With just 24 hours in a day, time is a limited resource. According to new research from the Atlanta Fed, how we allocate those precious hours has changed quite a bit over the past 50 years.
The paper, "Home Hours in the United States and Europe," compares trends and levels of home work hours on both sides of the Atlantic. Perhaps not surprisingly, authors Lei Fang and Cara McDaniel found that both Americans and Europeans spent fewer hours on household chores than they did in the 1960s. Americans, among all nationalities studied, spent the least amount of time on such tasks, which include laundry, cleaning, and cooking.
Employment, net wealth key determinants
Women's decisions about how to allocate their time are driving the cross-country differences, the authors found. Indeed, the decline in home hours is entirely due to women, as men in all of the countries in the study saw their home hours increase. Moreover, countries with larger declines in home hours have a larger decline in female home hours.
It's not all work and no play, however. "Although both men and women reallocate their time from market to home and vice versa, they are also allocating more time to other activities, mainly leisure," the researchers noted.
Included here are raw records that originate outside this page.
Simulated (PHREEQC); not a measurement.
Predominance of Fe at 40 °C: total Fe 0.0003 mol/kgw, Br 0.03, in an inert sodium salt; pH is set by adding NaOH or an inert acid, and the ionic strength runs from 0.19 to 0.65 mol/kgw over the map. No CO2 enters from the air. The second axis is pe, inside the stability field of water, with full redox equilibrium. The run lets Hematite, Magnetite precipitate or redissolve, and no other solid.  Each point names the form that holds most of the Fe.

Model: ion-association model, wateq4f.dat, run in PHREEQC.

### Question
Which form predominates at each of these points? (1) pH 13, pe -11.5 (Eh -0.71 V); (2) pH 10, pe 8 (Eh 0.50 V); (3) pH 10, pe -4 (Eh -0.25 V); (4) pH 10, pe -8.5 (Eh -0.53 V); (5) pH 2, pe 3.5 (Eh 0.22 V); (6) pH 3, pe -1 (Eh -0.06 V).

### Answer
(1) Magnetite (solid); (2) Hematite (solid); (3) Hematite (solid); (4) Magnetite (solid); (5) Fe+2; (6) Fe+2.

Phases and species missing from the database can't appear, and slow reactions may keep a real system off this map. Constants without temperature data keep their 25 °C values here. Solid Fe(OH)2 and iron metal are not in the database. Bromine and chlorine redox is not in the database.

Young, old groups display biggest differences
Another pattern to emerge was that prime-aged Americans and Europeans exhibited similar time allocations than did the young and old groups. The authors also find that across countries, decades, and sexes, the young spent less time and the old spent more time at home than prime-age individuals.
Overall, "combined work [the sum of market and home work] has declined for all age groups of both sexes, although the lowest and highest decreases were found for the prime-age group and the young group, respectively," they said.